When it comes to celebrating top grub, The World’s 50 Best Restaurants list is the Godfather presiding over the food industry. This year’s ceremony in Bilbao drew the great and the good from the world’s top eateries to celebrate pioneering restaurants and chefs. The resultant list gives some key insights into what has and hasn’t changed in the food industry as a whole. Here are three of the key takeaways.
Gender equality has improved (but not a lot)
The number of female chefs on the list increased from last year’s three, to five. While that’s an improvement, it’s also a tiny fraction of a 50-strong list of restaurants. It’s also surprising considering the food industry’s recent efforts to make itself more hospitable to all, supporting teams and nurturing talent, tackling the image of kitchens as male-dominated and aggressive and having more open discussions about hours and splitting shifts.
Previously labelled ‘insulting’ by industry experts for even existing at all, the ‘Best Female Chef’ award was once again hotly contested. After all, a chef is a chef, regardless of gender. This year it was awarded to the UK’s own Clare Smyth for her solo debut at Core in London, but strangely the restaurant itself was missing from the list.
In an acceptance speech that touched on gender equality and improving the work environment in kitchens, Smyth said throughout her career she’d been asked, ‘What is it like to be a female chef?’ to which she replied, ‘I’m not sure what you mean, because I’ve never been a male chef.’
The benefits of a gender diverse workplace and equal hiring practices have been well documented. Higher engagement, more creativity and better talent recruitment, to name just a few. A recent study by McKinsey & Company found that companies in the top quartile for gender diversity were 21 percent more likely to have above-average profits.
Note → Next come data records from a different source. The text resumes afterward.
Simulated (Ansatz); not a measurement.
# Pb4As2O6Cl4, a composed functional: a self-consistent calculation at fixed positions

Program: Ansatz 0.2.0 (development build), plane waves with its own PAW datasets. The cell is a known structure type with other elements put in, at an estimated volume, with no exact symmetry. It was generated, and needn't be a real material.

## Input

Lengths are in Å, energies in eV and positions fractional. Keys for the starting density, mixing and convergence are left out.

Peruvian food is having ITS moment
Consumers have already developed a taste for ceviche, quinoa and of course the pisco sour, but this year we predict a boom in Peruvian fast food offerings like blue and purple corn, pork-belly stuffed chicharrón sandwiches and salchipapas – a sausage and French fries mash up, served with coleslaw. You can even expect edgier options like beef heart skewers to enter the mainstream. Three restaurants from Peru made it onto this year’s list, including one – Central in Lima – that made the top five – no mean feat for a relatively small country. Latin American cuisine has rocketed in popularity and this shows no sign of slowing. The National Restaurant Association named it as one of 2018’s top 20 food trends.
Expect to see a lot more Peruvian food and drink in 2018/19.
Sustainable business strategies need to be ramped up
Sustainability has come a long way since 2014. That year, the Sustainable Restaurant Award was launched and awarded to Spanish restaurant Azurmendi, which at the time was deemed to be doing everything possible to care for the planet and the local community. Last year, Japan’s L’Effervescence won for its nose-to-tail and root-to-fruit approaches, ensuring that there is no unnecessary waste. And this year the trophy was handed back to Azurmendi, which improved its sustainability rating from an impressive 84% to 93% over a four-year period, proving that in the search for a sustainable future, there are no limits that cannot be broken.
The banning of plastic straws is just the beginning of a seismic shift in attitude, which will cause businesses to step up to the challenge of implementing sustainable practices.